A Forgotten Life: Is Animal Cruelty Being Ignored?
A vigil is planned to remember an animal that was beaten to death one year ago, and to raise awareness about how animal cruelty is handled in Ocean County.
The incident happened in Lacey Township in December 2018, when a raccoon caught in a snare trap was repeatedly beaten with a baseball bat until it died. Video of this beating was shared on social media by the youths that did it.
Although the animal cruelty with video proof caused an immediate public outcry for action, the Ocean County Prosecutor’s office, who had the responsibility of animal cruelty enforcement, was completely silent.
In March 2019 the New Jersey Fish and Wildlife council saw the video.
In their minutes they admitted the raccoon was treated inhumanly but the council refused to revoke the trapping license from the youths, and referred the matter back to the County prosecutor’s office to handle.
Winter turned to spring, and the Ocean County Prosecutor’s office continued to remain silent.
In July 2019 Senator Bob Smith was shown the video. This prompted him to write a letter to Attorney General Gurbir Grewal requesting that the Ocean County prosecutor address this cruelty, and also recommended that the youth’s trapping license be taken away.
To date, Senator Smith’s requests have been ignored.
Now, one year after the raccoon beating, the Ocean County Prosecutor’s office still remains silent about this case, stating they cannot comment on juvenile matters.

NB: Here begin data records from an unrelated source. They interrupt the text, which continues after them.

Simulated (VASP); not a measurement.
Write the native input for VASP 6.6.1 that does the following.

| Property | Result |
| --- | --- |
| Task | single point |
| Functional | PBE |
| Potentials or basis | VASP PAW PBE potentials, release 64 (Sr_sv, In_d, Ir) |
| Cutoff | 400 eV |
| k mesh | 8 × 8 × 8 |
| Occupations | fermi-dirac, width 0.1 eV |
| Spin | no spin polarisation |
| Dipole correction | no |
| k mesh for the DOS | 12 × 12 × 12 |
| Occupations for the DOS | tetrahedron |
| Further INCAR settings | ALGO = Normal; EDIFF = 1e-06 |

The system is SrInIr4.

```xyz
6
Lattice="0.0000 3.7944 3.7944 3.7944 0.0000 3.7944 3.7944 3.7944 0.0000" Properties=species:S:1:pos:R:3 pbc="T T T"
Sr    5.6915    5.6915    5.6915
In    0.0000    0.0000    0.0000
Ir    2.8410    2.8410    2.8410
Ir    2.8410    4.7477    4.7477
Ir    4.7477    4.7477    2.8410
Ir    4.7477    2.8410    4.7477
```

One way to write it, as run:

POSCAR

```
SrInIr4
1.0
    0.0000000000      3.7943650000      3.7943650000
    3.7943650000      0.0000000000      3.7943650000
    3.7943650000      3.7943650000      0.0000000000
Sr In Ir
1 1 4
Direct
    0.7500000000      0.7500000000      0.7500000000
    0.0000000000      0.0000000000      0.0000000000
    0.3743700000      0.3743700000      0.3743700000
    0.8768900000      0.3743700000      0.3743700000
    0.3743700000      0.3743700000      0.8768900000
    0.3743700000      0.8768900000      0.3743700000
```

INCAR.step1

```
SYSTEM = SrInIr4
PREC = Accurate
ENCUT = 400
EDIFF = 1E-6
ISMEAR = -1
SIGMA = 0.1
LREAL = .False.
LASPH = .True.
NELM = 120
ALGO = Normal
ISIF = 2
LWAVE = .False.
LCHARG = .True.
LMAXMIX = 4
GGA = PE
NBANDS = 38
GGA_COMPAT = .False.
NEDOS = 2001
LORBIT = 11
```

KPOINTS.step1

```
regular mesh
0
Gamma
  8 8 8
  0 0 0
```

“This isn’t true,” said Barry Bendar of the Lacey Raccoon Task Force, an animal abuse awareness group that formed after the incident. “The Ocean County prosecutor issues press releases about other juvenile cases, so why won’t they tell the public what steps were taken regarding this animal cruelty case? Is it because they are completely ignoring their enforcement responsibility?”
A December 6th vigil is planned at the Ocean County Prosecutor’s office on Hooper Ave. from 2-5 pm by the Lacey Raccoon Task Force.
Bendar said “We want to remember this animal’s life, and help keep the spotlight on animal cruelty cases that should never be ignored by the prosecutor.”